Gleason and Carney? No! Astin and Ingels: A Look at I’M DICKENS, HE’S FENSTER

Welcome to a new Wildcard Wednesday! This week, I’m sharing a seldom-seen episode of the single-season classic I’m Dickens, He’s Fenster (1962-1963, ABC), a multi-camera favorite that was created by the great Leonard Stern (The Honeymooners, The Phil Silvers Show, Get Smart, He & She, McMillan & Wife) and starred The Addams Family‘s John Astin with funnyman Marty Ingels as a pair of carpenter best friends, always finding themselves in slapstick shenanigans and often to the amused chagrin of Astin’s TV wife, played by future I Dream Of Jeannie co-star Emmaline Henry. You may be aware of this series, courtesy of a 2012 DVD release that contains 16 offerings: the first half of the 32-episode run. (That the entire series wasn’t made available, and probably won’t be made available, is one of the saddest TV-on-DVD tragedies.)

The show — which featured recurring support from David Ketchum, Henry Beckman, Frank De Vol, and Noam Pitlik as the main duo’s work chums — became a Friday night favorite for lovers of physical comedy, as the antics of the well-cast central leads were likened to classic bits performed by great silent film legends. More accurately, however, their beautifully crafted routines were reminiscent of Jackie Gleason and Art Carney’s work on The Honeymooners, on which creator Stern had been a key contributor. In fact, there are quite a few similarities between these two series, both grounded by a central friendship between goofy screwballs, one constantly aggravated (Astin/Gleason), the other constantly aggravating (Ingels/Carney), whose hijinks together — most of them involving slapstick — inspire the episodic stories. If anything, Stern only refined the format for I’m Dickens, He’s Fenster by A) having the two men be coworkers, making it easier to pair them in plot, and B) dropping one of the wives, allowing for another distinction between the two characters: one is a somewhat settled married man, and the other a swinging, carefree bachelor… which provides more conflict.
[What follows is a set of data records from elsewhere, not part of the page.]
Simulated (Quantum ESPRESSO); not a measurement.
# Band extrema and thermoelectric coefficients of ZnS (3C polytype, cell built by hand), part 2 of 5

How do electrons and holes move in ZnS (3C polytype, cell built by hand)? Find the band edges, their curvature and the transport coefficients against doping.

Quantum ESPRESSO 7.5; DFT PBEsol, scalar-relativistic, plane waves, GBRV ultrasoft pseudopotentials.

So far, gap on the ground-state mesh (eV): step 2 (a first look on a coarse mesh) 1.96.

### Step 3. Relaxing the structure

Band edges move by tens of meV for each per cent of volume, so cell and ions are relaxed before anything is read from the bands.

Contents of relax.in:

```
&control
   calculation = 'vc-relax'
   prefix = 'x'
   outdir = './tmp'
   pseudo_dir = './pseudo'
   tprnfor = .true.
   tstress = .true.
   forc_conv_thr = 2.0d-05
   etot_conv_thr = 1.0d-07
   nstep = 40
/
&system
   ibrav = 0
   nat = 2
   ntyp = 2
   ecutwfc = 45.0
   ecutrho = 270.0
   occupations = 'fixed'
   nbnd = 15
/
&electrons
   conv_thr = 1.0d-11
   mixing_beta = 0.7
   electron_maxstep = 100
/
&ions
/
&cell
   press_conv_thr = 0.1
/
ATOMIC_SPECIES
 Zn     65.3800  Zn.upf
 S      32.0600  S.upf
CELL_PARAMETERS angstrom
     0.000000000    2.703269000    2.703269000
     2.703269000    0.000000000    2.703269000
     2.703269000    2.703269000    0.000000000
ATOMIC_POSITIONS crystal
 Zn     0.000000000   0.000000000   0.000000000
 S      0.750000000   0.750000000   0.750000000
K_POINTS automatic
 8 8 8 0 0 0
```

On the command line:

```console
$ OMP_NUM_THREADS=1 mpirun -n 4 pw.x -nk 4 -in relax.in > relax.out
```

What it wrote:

Other frequent writers included long-time Sid Caesar vet Mel Tolkin, along with Don Hinkley, Stern’s pal from The Steve Allen Show, and Jerry Davis, future producer of Bewitched, That Girl, and The Odd Couple (not to mention Stern’s The Good Guys). But the show truly belonged to Stern, who seemed to count it as the favorite of his short-lived classics — it was the first he sought to get released, right before his unfortunate passing in 2011 — and so the comparisons to his earlier work, specifically The Honeymooners, hold extra water. And to that point, I’m Dickens, He’s Fenster also shares flaws with that series — namely, a weakened emphasis on character, for they’re in deference to the funny idea, or rather, the weekly slapstick moments that define the series’ creative reason for being. To wit, this isn’t a venue for character in the same way that other physically-laden shows like I Love Lucy or The Dick Van Dyke Show (to which this series is sometimes compared, erroneously) also managed to be. And it certainly doesn’t have the MTM-esque humanity that other scribes would help impart to Stern’s future efforts, like my beloved He & She and even The Governor And J.J. after that… Nevertheless, I’d say this show is a step in the right direction, with more believable and emotionally rich regulars than The Honeymooners, and indeed, I think that’s also a credit to the performers, who can do more than just pratfalls; they make you care about them and their relationship, too.

So, I wish I was able to make a list of favorites. But with only half the series currently available, I can’t. Oh, sure, I could mention funny half-hours like “Nurse Dickens,” “Part-Time Friend,” “The Acting Game,” “The Toupee Story,” and “How Not To Succeed In Business,” while saying that the best episode, BY FAR, is “The Joke,” which was broadcast on December 7, 1962, written by Stern, Hinkley, and Tolkin, and concerns a violent debate over whether or not a joke is funny. (Such a simple premise — the story is credited to Fred Freeman and a young Garry Marshall!) But I don’t know how they stack up against the run’s latter half, which includes “Table Tennis, Anyone?” — an entry one critic compared to Lucy’s “Job Switching” and Silvers’ “The Court Martial.” My hunch is that’s likely hyperbolic (see a clip here), but I’m sure it’s great, and underscores how impossible it is to make a solid, significant study of only half a series… However, I have a few unreleased outings, and I want to share one here: the last original entry, “Hotel Fenster,” in which Fenster finds himself playing host to a bunch of stray friends. It was first broadcast by ABC on May 10, 1963written by Jerry Davis and Mel Diamond, and directed by Leonard Stern. Enjoy!



Come back next week for another Wildcard! And stay tuned Tuesday for Danny Thomas!

2 thoughts on “Gleason and Carney? No! Astin and Ingels: A Look at I’M DICKENS, HE’S FENSTER

  1. Hi Jackson,

    You briefly mentioned THE GOOD GUYS here as a later Stern production. Have you been able to watch much or any of it? I’ve seen a few episodes of it, and I thought the pilot (w/ guest star Wiliam Daniels & airing 3rd in the series) was pretty funny. The show was 3-camera w/ live audience in Season 1, but it switched to single-camera w/ laugh track in Season 2, and it didn’t seem as funny then I like that it gave Herb Edelman, as Bob Denver’s co-star, some good exposure, that included a TV Guide cover profile. I liked him later in the Sat. morning sitcom, BIG JOHN LITTLE JOHN.

    • Hi, Jon! Thanks for reading and commenting.

      I’m afraid I can’t say any more about THE GOOD GUYS since the last time you asked.

      Yes, as a late ‘60s multi-cam from Talent Associates, THE GOOD GUYS is definitely on my radar. It’ll get its due here. However, I’m holding out for more than the nine or so episodes in known circulation, and I feel no rush to contrive a reason to force premature coverage without the necessary material.